As popular discontent against them intensified into riots, Imelda and her dictator husband obtained American assistance and were spirited away, via a US base on Philippine soil, to Guam, an American island territory in the western pacific, and then on to the US Pacific island state of Hawaii. As news of the Marcos’s departure spread, the rioting crowds broke into the Presidential Palace. Although some looting took place by the angriest of the rioters, the majority of the populace were surprisingly respectful of the Palace, many treating the experience as something akin to a museum visit.


It was at this point that Imelda’s collection of approximately 1220 pairs of shoes and other possessions was discovered. Most survived the uprising against the Marcos dictatorship, and were transferred to a handful of museums across the country, including the Marikina City Footwear Museum and National Museum of the Philippines, both in the Manilla area, as well as her ancestral home in Tacloban on the Philippine island of Leyte, which also serves as a museum.


However, in the decades since the uprising, almost half of the shoes have been damaged, with only about 750 remaining in 2012. Floods, leaky museum ceilings, insects and general neglect have caused them to fall apart, with the Phillippine government declaring that the collection is “worthless”.

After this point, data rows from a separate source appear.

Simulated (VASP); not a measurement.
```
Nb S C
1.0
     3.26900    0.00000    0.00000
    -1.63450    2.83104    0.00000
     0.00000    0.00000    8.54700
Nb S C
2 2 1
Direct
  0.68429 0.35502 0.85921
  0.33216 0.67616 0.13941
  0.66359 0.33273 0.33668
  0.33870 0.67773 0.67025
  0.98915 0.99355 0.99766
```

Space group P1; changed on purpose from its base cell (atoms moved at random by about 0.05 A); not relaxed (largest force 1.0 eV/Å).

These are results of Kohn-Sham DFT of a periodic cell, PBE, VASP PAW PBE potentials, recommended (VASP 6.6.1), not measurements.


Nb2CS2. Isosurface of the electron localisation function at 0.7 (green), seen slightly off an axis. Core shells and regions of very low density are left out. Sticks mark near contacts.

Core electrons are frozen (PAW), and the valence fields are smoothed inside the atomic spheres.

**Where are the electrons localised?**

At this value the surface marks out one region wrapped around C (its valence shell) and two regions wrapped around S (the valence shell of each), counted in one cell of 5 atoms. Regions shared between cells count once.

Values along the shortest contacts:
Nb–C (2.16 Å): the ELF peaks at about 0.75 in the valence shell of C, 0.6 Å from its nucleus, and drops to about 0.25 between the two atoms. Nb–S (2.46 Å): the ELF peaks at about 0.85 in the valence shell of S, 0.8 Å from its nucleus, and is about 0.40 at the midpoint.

So why the attachment to shoes and material things? Why did she want them, and how did she afford them?


Firstly, her attachment to material trappings stemmed from the austerity caused by the Second World War and its aftermath: pre-marriage Imelda had very few shoes and in fact was not particularly wealthy – she worked as a singer at a Manilla music store before meeting Ferdinand.


Once Ferdinand became elected president, he changed his role from that of democratic leader to dictator and his rule became known as a “kleptocracy”, which is “rule by thieves”. This is due to the Marcos family’s plundering of the national treasury and to their increasing of the Phillipine national debt from $2 billion to $30. And so this gave Imelda more than enough money to buy many hundreds of pairs of shoes.


Although some were designer, many of Imelda’s shoes were cheaper, more basic styles. Even the pair that she grabbed while fleeing the palace into exile in Hawaii were simple Espadrilles from Nordstrom, which cost only a few US dollars. She did, however, buy shoes in quantity, which is why so many pairs were found in the palace after her departure.


So how did Ferdinand and Imelda get away with their 20-year kleptocracy? The short answer is that, due to Ferdinand’s anti-communist views, he was propped up by the United States during most of his rule. This was US policy during the Cold War: the USA would essentially support anyone who was opposed to communism. Ferdinand was far from the only dictator propped up by Uncle Sam during this period. Additionally, Ferdinand initially had the support of the armed forces as he vastly expanded them. Later, this support slipped and the army’s support of the people was crucial in the success of the People Power Revolution.


Despite her poor treatment of the Philippine nation and people, Imelda remains popular in the country to this day, and is an integral part of its popular culture, even being elected to parliament since her return to the country from exile in Hawaii.